As wedges continue to take over more and more of your bag, I have long wondered why there are not more cavity backed versions around.
Around 84% of golfers now play with some sort of cavity backed irons because of the forgiveness they provide due to the higher MOI from the peripheral weighting around the head.
Therefore why would you switch to a blade style wedge when you have to move from your cavity back set wedge, especially in the lower lofts of 50° and less. The loft might mean the requirement for forgiveness is less, but the sweet spot will be smaller and towards the heel side of the face.
Cleveland thankfully agree and the result is the cavity back CBX wedge.
This is not the first time Cleveland has created a cavity back wedge as they have had many CB versions of their blade wedges, which have provided a larger head with less resistance to twisting like the most recent RTX-3 CB.

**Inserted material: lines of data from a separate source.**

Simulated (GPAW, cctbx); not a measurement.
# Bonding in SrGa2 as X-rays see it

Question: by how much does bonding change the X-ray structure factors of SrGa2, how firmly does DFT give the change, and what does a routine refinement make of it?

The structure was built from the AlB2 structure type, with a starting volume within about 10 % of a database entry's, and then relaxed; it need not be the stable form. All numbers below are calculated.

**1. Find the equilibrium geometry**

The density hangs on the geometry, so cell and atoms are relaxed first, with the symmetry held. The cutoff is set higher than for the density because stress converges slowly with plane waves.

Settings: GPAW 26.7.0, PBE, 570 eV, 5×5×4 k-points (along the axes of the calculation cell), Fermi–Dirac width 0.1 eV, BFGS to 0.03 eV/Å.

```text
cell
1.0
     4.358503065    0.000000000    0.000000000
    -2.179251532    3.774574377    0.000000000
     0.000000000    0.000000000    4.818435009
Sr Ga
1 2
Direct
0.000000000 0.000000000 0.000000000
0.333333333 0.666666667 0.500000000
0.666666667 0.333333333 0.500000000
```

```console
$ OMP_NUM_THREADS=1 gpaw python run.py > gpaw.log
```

However the CB versions have tended to be based on the standard blade wedges like the one below and the CBX is the first one to be designed from scratch as a cavity back wedge.
The main objective is to increase the MOI and the peripheral weighting around the back of the head and the black sole weight saves 76g of mass from what would be the muscle back that is then moved to the edges.
The sole has also been made wider, especially in the centre where it is 5mm wider and the toe area where it is 9mm wider than the RTX-3 sole. It maybe looks a bit toe heavy on the sole, but it plays in a very balanced way.
This also moves a greater proportion of the weight towards the toe of the club and as a result the centre of gravity (CG) is more towards the middle of the club and now it is around 2-3mm from the geometric centre of the face.
This may sound odd, but it is little known that with blade clubs the CG is towards the heel side of the centre because the weight of the hosel makes the heel side of the club heavier.
Cleveland claim that the CG of the CBX is around 5mm or more closer to the centre than most other leading blade style wedges and they call this Feel Balancing Technology, because we must have 3 word tech in every product.
At address the mid-sized rounded face sits nicely behind the ball with just a little bit of curve on the leading edge.
Compared to the RTX-3 the overall design of the shape is very similar so if you want to combined the two models or switch from one to the other then visually there will be very little difference.
The sole still features the Dual V-Sole that we first saw on the RTX-3 and which is very playable, especially from grass.
Unlike previous Cleveland wedges all the lofts from 46° to 60° now only come one standard bounce, but the wider sole works with this to increase the forgiveness to reduce the likelihood of chunking.
This is one of the key benefits of this shape as those who may be a little jumpy around the greens will find that the CBX gives them a little more margin for error from that wider sole, as has been proved by previous wide sole Cleveland wedges.
The bounce plays pretty much on the number and the versatility of the sole means that you can vary the lie to increase or decrease how much of it is in play.
The Dual V-Sole is comfortable being opened up as there is a little bit of heel and toe relief that combines with the narrower heel to make this possible.
The CBX is also quite a light wedge to play with and this is due in part to a new True Temper Dynamic Gold 115 wedge shaft that not surprisingly weighs around 115g.
I have had 106g Dynamic Gold S300 SL shafts in my wedges for years so this shaft is not exactly revolutionary. However whatever True Temper has done to get the flex profile right for a wedge does give it a different feel to the SL and it really adds to the concept of a light, easy to play cavity back wedge.
The face features the same ROTEX 3 grooves which combines Zip groove design, micro milling of the said grooves and then laser milling of friction lines between the grooves.
This is a proven Cleveland feature and the spin from the CBX wedge is right up there with the best in the market and provides the right balance of grip and roll.
Compared to the RTX-3, the feel is maybe not quite as sharp as a blade because of that cavity back design, but that is not a negative and it’s just going to come down to personal preference.
Good wedge players who have grown up on blade or tour style wedges should not be put off by the CBX as they will be able to do everything they want with them. If they are using split cavity irons, then having the cavity back CBX for any full shot wedges before moving to the RTX-3 for touch shots around the green would be worth considering.
For high single figure players and upwards who should be playing cavity back irons, then the Cleveland CBX offers the best of both worlds, with traditional wedge performance from a more forgiving sole and modern cavity back design.